Berry v. People

36 Ill. 423 | Ill. | 1865

Mr. Justice Breese

delivered the opinion of the Court:

The plaintiff in error was indicted at the March term, 1864, of the St. Clair Circuit Court for a violation of section one hundred and thirty of the criminal code, and on trial by the court at the succeding October term, was convicted, and a fine imposed of twenty-five dollars and costs, for which judgment was rendered. The offense was committed in the city of Belle-ville, in St Clair county, in January, 1864, and was proved as charged.

To make out a defense, the plaintiff in error introduced the charter of the city of Springfield, granted in 1840, and adopted by the then town of Belleville as its city charter in 1850, and which so remained without any alteration until a new charter was adopted, on the eighteenth of February, 1859.

By the twenty-first section, of article five, of the charter first adopted, power was given the city council to tax, restrain, prohibit and suppress tippling houses, and dram shops, gaming houses, bawdy and other disorderly houses.

Section thirty-five gave the city council exclusive power by ordinance, to license, regulate and suppress and restrain billiard tables, and from one to twenty pin alleys, and every other description of gaming or gambling. Sess. Laws, 1839-40, page 6.
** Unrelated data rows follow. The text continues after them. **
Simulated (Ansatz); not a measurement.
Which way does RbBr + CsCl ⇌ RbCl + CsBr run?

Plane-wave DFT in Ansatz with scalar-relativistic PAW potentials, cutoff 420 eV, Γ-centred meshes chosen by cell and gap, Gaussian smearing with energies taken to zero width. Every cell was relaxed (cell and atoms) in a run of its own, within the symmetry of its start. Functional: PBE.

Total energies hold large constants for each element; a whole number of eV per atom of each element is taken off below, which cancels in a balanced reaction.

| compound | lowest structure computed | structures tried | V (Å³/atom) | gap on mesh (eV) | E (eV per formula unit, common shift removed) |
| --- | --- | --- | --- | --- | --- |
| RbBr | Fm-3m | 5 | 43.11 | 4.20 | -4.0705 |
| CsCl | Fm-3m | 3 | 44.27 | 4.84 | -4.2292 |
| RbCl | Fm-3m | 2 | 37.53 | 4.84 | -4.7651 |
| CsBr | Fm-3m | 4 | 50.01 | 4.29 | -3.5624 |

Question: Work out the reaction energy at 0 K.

Under this power, the city passed and published, on the 26th of August, 1851, an ordinance, still in force, of the following purport:

“ Sec. 3. Whoever shall in this city set up or keep any gaining table, or gambling device, at which any game of chance shall be played for money or property, or anything representing money or property, or shall at any such table or device, or at any game of chance, bet, win, or lose any money ■or property, either in specie or anything representing the same, or shall suffer any such table or device at which any game of chance is played, to be set up or used in any tenement in his possession, or under his control, shall be deemed guilty of a .misdemeanor, and shall forfeit and pay a sum of not less than twenty-five dollars for every offense, and it shall he the duty of the mayor, on receiving satisfactory information of any snch table or device being set up and used, to issue his warrant to the city marshal, commanding him to destroy the same, which warrant shall be immediately executed.”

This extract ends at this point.